Comment by keyle
22 days ago
I haven't upvoted a story so fast in ages! j/k
In 2022, I interviewed with a company... in crypto.
I was the oldest in the company by a decade at least. They kept telling me they wanted experience. I have plenty, of experience. I was cautiously optimistic.
They eventually failed me on a test of reactJS. The funniest part was when I asked for feedback, the reason they gave me, were showing poor engineering technique on their end; a lack of understanding of what makes it down the wire.
So they wanted experience, but not the experience that prevents them from making mistakes of their own; not an experience that threatened their views. I realised this later. Young rock-star developers want experienced people around them, maybe, but they want to be free to reinvent the wheel on a whim.

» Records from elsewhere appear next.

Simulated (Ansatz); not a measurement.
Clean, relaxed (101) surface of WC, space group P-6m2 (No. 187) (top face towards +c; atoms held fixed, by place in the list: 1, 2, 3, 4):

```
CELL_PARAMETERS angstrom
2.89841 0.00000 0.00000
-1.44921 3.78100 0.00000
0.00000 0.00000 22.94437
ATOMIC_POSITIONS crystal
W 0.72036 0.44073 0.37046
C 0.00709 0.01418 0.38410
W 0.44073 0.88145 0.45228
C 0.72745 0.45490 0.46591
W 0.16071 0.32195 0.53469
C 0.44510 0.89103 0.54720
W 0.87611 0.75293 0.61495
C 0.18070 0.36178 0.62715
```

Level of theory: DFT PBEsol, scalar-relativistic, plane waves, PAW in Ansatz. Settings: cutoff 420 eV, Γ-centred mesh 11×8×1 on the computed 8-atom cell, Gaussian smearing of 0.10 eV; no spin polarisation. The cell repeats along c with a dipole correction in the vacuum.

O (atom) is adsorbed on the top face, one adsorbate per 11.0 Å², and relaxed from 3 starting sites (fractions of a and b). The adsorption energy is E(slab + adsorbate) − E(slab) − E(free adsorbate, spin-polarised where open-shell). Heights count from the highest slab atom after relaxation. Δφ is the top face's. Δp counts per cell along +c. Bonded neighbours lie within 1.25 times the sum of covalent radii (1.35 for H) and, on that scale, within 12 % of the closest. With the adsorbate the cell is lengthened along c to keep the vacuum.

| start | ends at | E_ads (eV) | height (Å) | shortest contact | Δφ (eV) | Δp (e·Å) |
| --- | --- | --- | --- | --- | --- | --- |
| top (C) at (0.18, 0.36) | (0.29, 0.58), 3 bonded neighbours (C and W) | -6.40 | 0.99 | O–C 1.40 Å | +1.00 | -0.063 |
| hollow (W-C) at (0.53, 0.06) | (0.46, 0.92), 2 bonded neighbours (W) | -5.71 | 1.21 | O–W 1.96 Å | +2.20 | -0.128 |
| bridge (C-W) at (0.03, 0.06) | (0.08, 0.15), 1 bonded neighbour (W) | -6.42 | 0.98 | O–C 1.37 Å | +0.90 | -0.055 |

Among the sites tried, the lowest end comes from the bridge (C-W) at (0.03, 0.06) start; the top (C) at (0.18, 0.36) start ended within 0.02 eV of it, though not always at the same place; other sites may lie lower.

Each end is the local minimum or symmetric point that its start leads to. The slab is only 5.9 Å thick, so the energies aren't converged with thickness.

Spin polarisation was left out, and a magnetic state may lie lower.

Now when I interview some place and I eerily feel old, I just bow out respectfully. No point wasting everyone's time.
My automatic “red flag” was btree tests. As soon as I saw one of those, I knew I was wasting my time.
I was especially annoyed by recruiters that couldn’t do math. They loved all my experience, but ghosted me, as soon as they realized it came with gray hair. I guess the place is crawling with 35-year-olds with 30 years of experience.
As it turned out, I ended up giving up, and just retiring. I had the means, but wanted to keep working for at least another decade. I really enjoyed adding value. I was especially interested in helping small companies get on their feet, as my particular skillset would have been almost ideal for that, and my “nest egg” gave me a pretty good risk tolerance, along with a willingness to take a lower base.
Turns out that these were the exact companies that didn’t want me, though.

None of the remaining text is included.